Interesting that they’ve been made public at this point.

20 Comments on “Complaints Laid against Bishop of Winchester

      • There’s not very much that is nice or defensible about Jersey and its politics – or their society.

        • I described it on the radio as “a feudal oligarchy with broadband”, but despite its many faults that doesn’t give the Bishop of Winchester the right to trample over due process and canon law (as is alleged).

          • Let’s see if there is any substance to the complaint, or whether the dull and witless way that the Dean handled things proves that the Bishop of Winchester had to take action against an obdurate island where abuse denial is a way of life.

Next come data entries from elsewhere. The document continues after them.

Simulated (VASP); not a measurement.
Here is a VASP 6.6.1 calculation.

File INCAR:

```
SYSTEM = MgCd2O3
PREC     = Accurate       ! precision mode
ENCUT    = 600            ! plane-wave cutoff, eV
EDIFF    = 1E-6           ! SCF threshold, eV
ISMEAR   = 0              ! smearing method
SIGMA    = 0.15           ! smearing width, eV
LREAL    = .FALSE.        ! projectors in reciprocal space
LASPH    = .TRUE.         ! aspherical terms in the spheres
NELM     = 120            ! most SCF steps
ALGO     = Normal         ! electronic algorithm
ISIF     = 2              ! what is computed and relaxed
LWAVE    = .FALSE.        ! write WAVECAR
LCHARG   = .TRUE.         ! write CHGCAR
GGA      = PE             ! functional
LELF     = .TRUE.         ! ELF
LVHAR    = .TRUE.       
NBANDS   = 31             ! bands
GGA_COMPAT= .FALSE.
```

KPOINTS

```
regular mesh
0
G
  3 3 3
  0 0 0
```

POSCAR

        • I am a native of Jersey and a member of the local church who is working to care for and support those who have been hurt by both ‘the Island system’ and by the ongoing fall-out from the ‘breakdown in relations between the Bishop and the Dean’ (as the BBC put it).

          The Island does indeed have many faults – I wrestle with them daily, alongside others who are personally affected by them.

          But, Pete, your disinterested comments from a distance are both hurtful and unhelpful.

          • Don’t you think that the reason why Jersey and its culture is so difficult to change is because there is a conspiracy of silence – and that anyone trying to change it is silenced? How would you suggest that “the Island system” can ever be challenged and made accountable?

            • It’s very clear there are powerful forces at play in Jersey, but to simply label anyone whose actions you don’t like as “freemasons” (I have it on good authority both complainants are very much *not* freemasons) is to both look for conspiracy theories when none exist AND to engage in ad hominem as a form of response to a genuine legal complaint.

              Arguably.

              • The Freemasonry thing was a quip – Jersey is well known for being in the grip of Freemasonry. It’s pretty clear that the Haut de la Garenne investigations were impeded by person or persons unknown. The Police there are constantly criticised for partiality. And it’s not easy to see how the vested interests who protect the tax haven will be amenable to change. Whether freemasonry plays a part in keeping the island the way it is I’m sure we shall never know!
                Whether any of this affects their desire not to opt into various canons and measures of the Church of England, including the CDM, is also a matter for conjecture.

                • It’s still a quip that is personal and needs to be withdrawn.

                  I understand entirely the issue around whether Jersey should be subject to English Canon Law (at present it has it’s own), let alone the CDM process (though it does have its own process through the Ecclesiastical Court of Jersey). I guess the complication arises because (i) the Church of England in Jersey is the state church in that country in the same way that the Church of England is in England, (ii) the historical framework of the statutory position of the Church of England in Jersey rests in a different constitutional framework to the Church of England in England. Those two things need to be untangled carefully in order to understand how the historic relationship between the Bailiwick and Winchester Diocese (and the wider CofE) actually works, and indeed such an understanding is necessary for anyone seeking to exercise executive (or presumed executive) power in the Church on the island (which is where a lot of the present problems have arisen).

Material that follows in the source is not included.